By Yota Georgakopoulou
A: AppTek is a great choice of workplace for me because it is a mix of a small startup company but also a company with many years of experience, with a core of people who are interested in research and allow you time for scientific publications. It is easy in such an environment to have your ideas implemented, put into production and to do so very fast. We serve client requests very quickly; I like the short decision path and the great interactions with customers, the users of our technology, from who we can get direct feedback easily and improve our models. This is something I particularly enjoy, so after spending four years at a large company with a lot more bureaucracy, I decided to come back to a smaller one.
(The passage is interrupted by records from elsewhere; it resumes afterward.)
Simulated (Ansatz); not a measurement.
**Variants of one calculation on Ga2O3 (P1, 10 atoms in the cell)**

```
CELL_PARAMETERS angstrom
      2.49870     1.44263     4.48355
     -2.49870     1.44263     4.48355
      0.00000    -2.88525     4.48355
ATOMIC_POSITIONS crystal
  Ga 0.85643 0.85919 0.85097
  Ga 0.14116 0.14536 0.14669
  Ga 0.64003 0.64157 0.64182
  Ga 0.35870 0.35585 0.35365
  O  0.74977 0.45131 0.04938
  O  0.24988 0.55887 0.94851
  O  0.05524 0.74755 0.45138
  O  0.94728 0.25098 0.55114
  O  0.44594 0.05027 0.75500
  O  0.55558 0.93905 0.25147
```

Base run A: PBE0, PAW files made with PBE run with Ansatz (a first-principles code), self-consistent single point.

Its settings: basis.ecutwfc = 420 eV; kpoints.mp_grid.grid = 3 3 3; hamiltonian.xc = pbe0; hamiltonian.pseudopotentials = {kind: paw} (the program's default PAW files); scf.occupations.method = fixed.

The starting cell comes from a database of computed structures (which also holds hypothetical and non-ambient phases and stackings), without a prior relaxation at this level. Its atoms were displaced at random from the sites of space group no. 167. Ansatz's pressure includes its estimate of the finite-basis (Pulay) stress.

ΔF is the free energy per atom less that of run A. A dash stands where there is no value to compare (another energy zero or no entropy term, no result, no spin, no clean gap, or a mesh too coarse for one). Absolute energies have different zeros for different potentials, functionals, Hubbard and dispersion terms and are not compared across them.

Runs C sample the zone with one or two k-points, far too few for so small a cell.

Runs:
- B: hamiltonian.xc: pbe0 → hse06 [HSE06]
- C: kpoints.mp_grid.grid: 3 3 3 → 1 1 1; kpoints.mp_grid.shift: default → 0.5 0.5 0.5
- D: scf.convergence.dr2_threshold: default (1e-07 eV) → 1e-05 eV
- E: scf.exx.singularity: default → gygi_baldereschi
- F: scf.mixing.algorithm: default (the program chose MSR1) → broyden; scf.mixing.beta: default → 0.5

At AppTek I am the lead architect for MT, which means I lead a team of people who are all very talented and experienced researchers. Most of them work independently to a large extent, and I simply direct them down the path we need to go. But they also come up with their own ideas and develop parallel paths of their own. The other part of my role has to do with coming up with new ideas in the core MT research or in the applied research side of things, i.e., how to do things better. This creates an opportunity, especially for the more junior members of the team, to come up with their own ideas and perform quick implementations and tests that I may not have time to do myself. The result is new solutions that can be tested and implemented quickly to solve specific problems. I also enjoy programming and training models myself, and in a company of this size I still manage to find the time to do so.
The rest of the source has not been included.